The recent backlash around a Victoria's Secret Fashion Show "best bodies" story reminded us why our own "best practices" when it comes to talking about women's bodies have changed over the past few years.

By By Alyssa Sparacino (with reporting by Faith Brar)
Updated: January 26, 2018
Photo: Victor Virgile/Getty Images

You've probably heard that admitting where you went wrong is the first step toward making it right. Well, it's safe to say that much of the internet-Shape.com included-has been getting it wrong with stories that compare, rank, or even list a group of women by their bodies or specific body parts. More specifically, we're talking about "best of" lists, such as our own The Best Bodies of 2012's Dancing with the Stars and Top 10 Best-Dressed Fit Females at the 2012 Grammys, both of which, despite no ill intent from the colleagues who published them at the time and despite the fact that they got a lot of clicks, are stories we'd never do the same way today in 2017.

Not only are we reframing these kinds of stories to give a standing ovation for strong (in every form of the word), badass women we admire and feel inspired by, but we make it an everyday mission to celebrate all women for their strength, tenacity, commitment, and courage-none of which has anything to do with their looks. That said, when we noticed the backlash from a recent story published by Vogue.com, titled "The Best Victoria's Secret Bodies of All Time, From Gisele Bündchen to Bella Hadid," we knew we couldn't just report on the reaction like a normal news story. Because part of our responsibility in moving the conversation forward is owning up to those old stories we aren't so proud of-and also doubling down on our pledge to be a (loud) voice in the body-positive movement.

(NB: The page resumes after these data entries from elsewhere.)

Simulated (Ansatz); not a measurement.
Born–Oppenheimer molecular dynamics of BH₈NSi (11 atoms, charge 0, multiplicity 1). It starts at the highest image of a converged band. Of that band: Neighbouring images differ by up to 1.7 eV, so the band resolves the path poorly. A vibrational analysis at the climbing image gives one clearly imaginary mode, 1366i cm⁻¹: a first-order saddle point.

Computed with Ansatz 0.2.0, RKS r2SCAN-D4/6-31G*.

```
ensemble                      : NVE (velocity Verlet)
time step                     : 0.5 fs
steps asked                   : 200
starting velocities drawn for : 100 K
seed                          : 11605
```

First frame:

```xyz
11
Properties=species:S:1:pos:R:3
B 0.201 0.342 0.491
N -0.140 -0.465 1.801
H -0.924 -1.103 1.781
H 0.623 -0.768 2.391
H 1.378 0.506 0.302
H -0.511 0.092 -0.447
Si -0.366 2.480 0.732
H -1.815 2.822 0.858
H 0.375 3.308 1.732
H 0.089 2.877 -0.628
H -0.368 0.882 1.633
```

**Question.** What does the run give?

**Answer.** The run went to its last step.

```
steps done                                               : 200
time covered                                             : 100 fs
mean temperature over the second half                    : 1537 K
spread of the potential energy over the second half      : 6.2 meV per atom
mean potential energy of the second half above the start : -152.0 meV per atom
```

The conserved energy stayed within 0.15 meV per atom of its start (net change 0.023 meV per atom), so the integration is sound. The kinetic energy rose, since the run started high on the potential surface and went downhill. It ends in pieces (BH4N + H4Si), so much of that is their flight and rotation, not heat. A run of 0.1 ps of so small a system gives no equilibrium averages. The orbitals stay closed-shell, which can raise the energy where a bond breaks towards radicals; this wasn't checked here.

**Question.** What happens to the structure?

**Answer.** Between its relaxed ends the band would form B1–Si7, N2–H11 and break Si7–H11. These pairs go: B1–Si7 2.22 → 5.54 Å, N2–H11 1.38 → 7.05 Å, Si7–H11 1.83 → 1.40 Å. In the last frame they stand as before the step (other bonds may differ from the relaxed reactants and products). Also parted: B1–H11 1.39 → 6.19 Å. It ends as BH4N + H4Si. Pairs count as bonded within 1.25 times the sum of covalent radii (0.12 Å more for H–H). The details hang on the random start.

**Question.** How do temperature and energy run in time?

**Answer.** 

If you missed the buzz, Vogue is under fire (aka a Twitter comment storm) for the story they published ahead of the Victoria's Secret Fashion Show on Tuesday night, which features images of models from the iconic show's 1995 inception through today. Along with discussing their looks and outfits, the story also noted that Victoria's Secret, which has been in hot water for lacking diversity, has preferred more muscular and athletic bodies recently. Even still, the lingerie brand has yet to include plus-size models in the show-something that seemed to spark some subtle shade from Ashley Graham, and something we were calling for back in 2015. After Vogue promoted the story on Twitter, users were quick to respond, saying that simply choosing to feature only these select models as the "best" classifies as body-shaming. (Read up on the science of fat-shaming, and you'll see just how dangerous it can really be.)

"How is this even a thing?" one user wrote. "All their bodies are amazing hence strutting down a glittering runway in their underwear!" Another simply asked, "But, again, why are we comparing women's bodies?" Others called for the mag to use their reach to "boost self-esteem, not destroy it." Ultimately, the sentiment from commenters was not only that judging women on their appearances (even supermodels in lingerie) was a sexist practice we'd all like to see ended, but also concern that the practice helps foster an unrealistic beauty or body ideal.

Here's the thing: Vogue isn't alone. But while it's true that Shape and countless other brands have posted similar round-ups in the past, we are actually encouraged by these kind of comments that have helped us move away from these outdated "best bodies" stories. We love that our collective conversations have evolved. It's part of why we started the Love My Shape movement nearly two years ago, and why inclusivity and body-positivity is simply our way of doing things around here. #LoveMyShape isn't a story (although we have lots of them). #LoveMyShape isn't a social media campaign (yep, have that, too). #LoveMyShape is just a way of thinking, of showing yourself some self-love-something we hope becomes second nature to more and more women. Because feeling healthy and happy is for every body.

Are we still going to give you the insider info on how celebrities like Khloé Kardashian and Julianne Hough get their incredible bodies? Yep, because who says only the stars should get access to the best trainers? Are we still going to help you achieve your wellness goals, whatever they are? Yep, because living a healthy life means living a long and happy life. Are we still going to help you lose weight or get stronger if that's what you want? Hell yes, because bodies are incredibly powerful things, and crushing your goals feels awesome. But we're also going to keep reminding you to love yourself exactly how you are, that everyone's Personal Best looks different, and that taking a rest day (or three) doesn't need to be earned-you're owed it.

At the end of the day, the strong response from this most recent story is yet another reminder for all of us that we should pay close attention to the way we talk about women's bodies.